RIO DE JANEIRO, BRAZIL – Since Mexico declared war on organized crime in 2006 and up to April 7th, 85,053 people are reported missing and unaccounted for in the country.

The Undersecretary of Human Rights, Population and Migration of the Ministry of the Interior (Segob) Alejandro Encinas Rodríguez, informed that 10 states account for 76% of the disappearances: Jalisco, Michoacán, Mexico City, Tamaulipas, Nuevo León, Guanajuato, Sonora, Sinaloa, Zacatecas and the State of Mexico.

Jalisco, Michoacán, Mexico City, Tamaulipas, Nuevo León, Guanajuato, Sonora, Sinaloa, Zacatecas and the State of Mexico are the 10 states that account for 70% of disappearances. (Photo internet reproduction)

The federal official explained that in the last year, a 22% decrease in disappearances was reported.

“This is the most significant decrease we have had in this period, which already marks a trend in the last two years… We do not want to declare victory, but this is progressing well, we are getting results”, he said during President Andrés Manuel López Obrador’s press conference.

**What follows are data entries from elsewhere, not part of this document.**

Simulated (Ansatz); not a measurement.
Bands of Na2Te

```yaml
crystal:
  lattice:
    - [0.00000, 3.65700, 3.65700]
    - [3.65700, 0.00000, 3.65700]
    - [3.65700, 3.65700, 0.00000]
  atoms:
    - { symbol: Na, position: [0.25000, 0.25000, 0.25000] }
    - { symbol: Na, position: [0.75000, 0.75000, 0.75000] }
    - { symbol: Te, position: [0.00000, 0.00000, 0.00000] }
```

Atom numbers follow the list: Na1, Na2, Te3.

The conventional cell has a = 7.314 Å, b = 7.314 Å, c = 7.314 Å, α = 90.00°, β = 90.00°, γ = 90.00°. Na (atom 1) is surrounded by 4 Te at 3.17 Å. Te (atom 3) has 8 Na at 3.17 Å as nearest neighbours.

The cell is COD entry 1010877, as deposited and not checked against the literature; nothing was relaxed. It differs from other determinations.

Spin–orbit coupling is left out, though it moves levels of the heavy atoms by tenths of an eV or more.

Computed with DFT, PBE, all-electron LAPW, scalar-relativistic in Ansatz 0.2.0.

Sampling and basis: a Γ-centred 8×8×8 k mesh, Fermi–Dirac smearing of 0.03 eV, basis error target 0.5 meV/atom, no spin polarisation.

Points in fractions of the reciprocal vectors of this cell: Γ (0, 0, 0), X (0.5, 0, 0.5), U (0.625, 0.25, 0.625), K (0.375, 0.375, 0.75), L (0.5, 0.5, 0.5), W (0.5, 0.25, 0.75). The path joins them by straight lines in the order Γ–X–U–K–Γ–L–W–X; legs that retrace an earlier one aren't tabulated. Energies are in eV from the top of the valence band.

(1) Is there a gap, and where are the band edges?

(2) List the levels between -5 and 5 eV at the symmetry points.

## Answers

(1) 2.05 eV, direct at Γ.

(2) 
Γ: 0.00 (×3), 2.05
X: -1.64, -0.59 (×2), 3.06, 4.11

Regarding the disappearances of children under 18 years of age in the country, the undersecretary commented that 55% are female. The undersecretary informed that there is also a decrease in findings of clandestine graves. In 2020, 33% less was found, and so far, in 2021, a decrease of 18% has been reported.

The undersecretary commented that the findings of more clandestine graves during the beginning of the current administration are because the search efforts were intensified.

“It is due to the increased confrontation between criminal groups in different regions of the country, but also the intensification of search efforts. Only in these three months and one week of 2021, 293 search actions have been carried out,” he said.

Regarding the bodies located in the graves, the official reported that of the 2,736 bodies recovered in 1,606 clandestine burial sites. From December 2018 to March 2021, 38% had been identified, and 22.6% delivered to their relatives.

Tecomán, Colima; ‘Úrsulo Galván, Veracruz; Acapulco, Guerrero; Playa Vicente, Veracruz; Savatierra, Guanajuato, and Ahome, Sinaloa, are the municipalities where the majority of clandestine graves have been located, 456 (28%) of the total.

The head of the National Search Commission (CNB), Karla Quintana Osuna, commented that 1,413 search days had been carried out so far. She detailed that between 2019 and 2021, federal subsidies of more than 1,092 million pesos have been given to the federal entities for search actions.

The official commented that the National Search System is asking the Chamber of Deputies to establish an open parliament to discuss the Attorney General’s Office’s Organic Law.

“In the Organic Law there are still concerns regarding the National Search System, regarding the rights of missing persons’ relatives, regarding the support mechanism abroad and, of course, the implication that neither the Attorney General’s Office nor the state prosecutors’ offices should be excluded from the implementation of the law and the homologated search protocol,” she warned.